What is Elasticsearch?


It was released in 2010, and it has quickly become the most popular search engine. Built on Apache Lucene library, Elasticsearch is a free, open-source, RESTful and distributed search engine. It provides multitenant-capable full-text-searching with schema-free JSON documents and HTTP web interface. Apart from full-text-searching it is commonly used for business analytics or log analytics. It is developed in Java, and it is supporting most popular languages, such as Python, C# and PHP.

What does it do?

Elasticsearch can be used to search all kinds of data. It has real-time search, provides a scalable solution and supports multi tenancy. Elasticsearch is often used for storing data that needs to be sliced and diced or grouped by various dimensions. Its distributed architecture makes it possible to search and analyze huge volumes of data in real time, and it makes it easy to run a full-featured search cluster, though running it at scale still requires a substantial level of expertise. Compared to most NoSQL databases, Elasticsearch is equipped with powerful HTTP RESTful API that enables you to perform fast searches in real time.

Basic Concepts

For a better understanding of Elasticsearch it would not hurt to know basic concepts of its backend components.

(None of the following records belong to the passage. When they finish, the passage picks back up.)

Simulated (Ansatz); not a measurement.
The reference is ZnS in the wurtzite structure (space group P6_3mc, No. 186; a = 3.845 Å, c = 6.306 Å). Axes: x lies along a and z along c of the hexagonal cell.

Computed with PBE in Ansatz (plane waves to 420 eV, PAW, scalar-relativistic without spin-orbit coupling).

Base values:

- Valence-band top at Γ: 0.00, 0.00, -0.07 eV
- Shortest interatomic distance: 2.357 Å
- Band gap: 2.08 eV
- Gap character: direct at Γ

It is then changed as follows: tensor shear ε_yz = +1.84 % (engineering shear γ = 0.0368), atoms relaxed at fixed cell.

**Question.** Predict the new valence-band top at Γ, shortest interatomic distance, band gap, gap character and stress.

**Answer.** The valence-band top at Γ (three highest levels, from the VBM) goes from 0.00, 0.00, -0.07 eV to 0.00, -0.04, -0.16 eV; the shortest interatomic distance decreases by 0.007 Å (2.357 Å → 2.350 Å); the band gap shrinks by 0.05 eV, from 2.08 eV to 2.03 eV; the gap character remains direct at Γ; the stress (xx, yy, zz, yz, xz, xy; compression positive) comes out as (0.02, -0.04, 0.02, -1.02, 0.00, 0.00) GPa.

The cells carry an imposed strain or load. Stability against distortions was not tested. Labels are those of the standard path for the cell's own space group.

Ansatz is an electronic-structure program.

Document – simply, it is a basic unit of information that should be indexed. Within one index many documents can be stored.

Index – collection of documents with similar characteristics identified by unique name.

Node – part of cluster, identified by name, which is a single server. It participates in search capabilities and cluster’s indexing.

Cluster – collection of N nodes, together holding entire data.

Shard – small piece of index, each is fully-functional and independent index.

JVM – Elasticsearch is written in Java and thus uses JVM, which is a runtime engine that executes bytecode on many operating systems.

ELK Stack

ELK Stack is world’s most popular log analytics platform. It is acronym for three open source projects: Elasticsearch, Logstash and Kibana. Having Elasticsearch as search and analytics engine, Logstash as server-side data processing pipeline, and Kibana as data visualization tool with charts and graphs. The ELK Stack is popular because it fulfills a need in a log management and analytics space. It is providing users powerful platform that stores the data in scalable centralized data stores, collects and processes data from multiple data sources, and on the top of that, provides a set of tools to analyze the data. Logs have always existed, same as different tools for analyzing them. What has changed is the underlying architecture of the environments generating logs. Architectures have evolved into containers and micro services, which are deployed on clouds or hybrid environments. This is where centralized log management and analytics solution such as ELK Stack really stands out.

The key capabilities:

Storage – the ability to store data for extended periods of time.

Processing – the ability to transform logs into meaningful data for easier analysis.

Aggregation – the ability to collect and ship log messages from multiple data sources.

Analysis – the ability to create visualizations and dashboards on top of querying data.

In 2015, a Beat on ELK was dropped, introducing a family of lightweight, single-purpose data shippers into the ELK equation, called Beats.

Advantages and use cases
Some of Elasticsearch advantages are:

Easy to use API – provides simple RESTful APIs making indexing, searching and querying the data really easy.

Speed – using inverted indices to find the best matches for your full-text searches, makes it really fast even when searching from very large data sets.

Schema-Free – it accepts JSON documents.

Scalability – it is very easy to scale and its reliable as well.

Clarity – using aggregation, it allows to zoom out data and make sense of billions of log lines.

Compactness – combines different types of searches such as structured, unstructured, metrics, logging and Geo search.

Elasticsearch is used in various ways. The most common use cases are:

Data store – create a document store, searchable catalog and the logging system.

Data visualization

Application or Website search – very useful tool for effective and accurate searches.

Container monitoring

Logging and analytics – commonly used for analyzing data.

Infrastructure metrics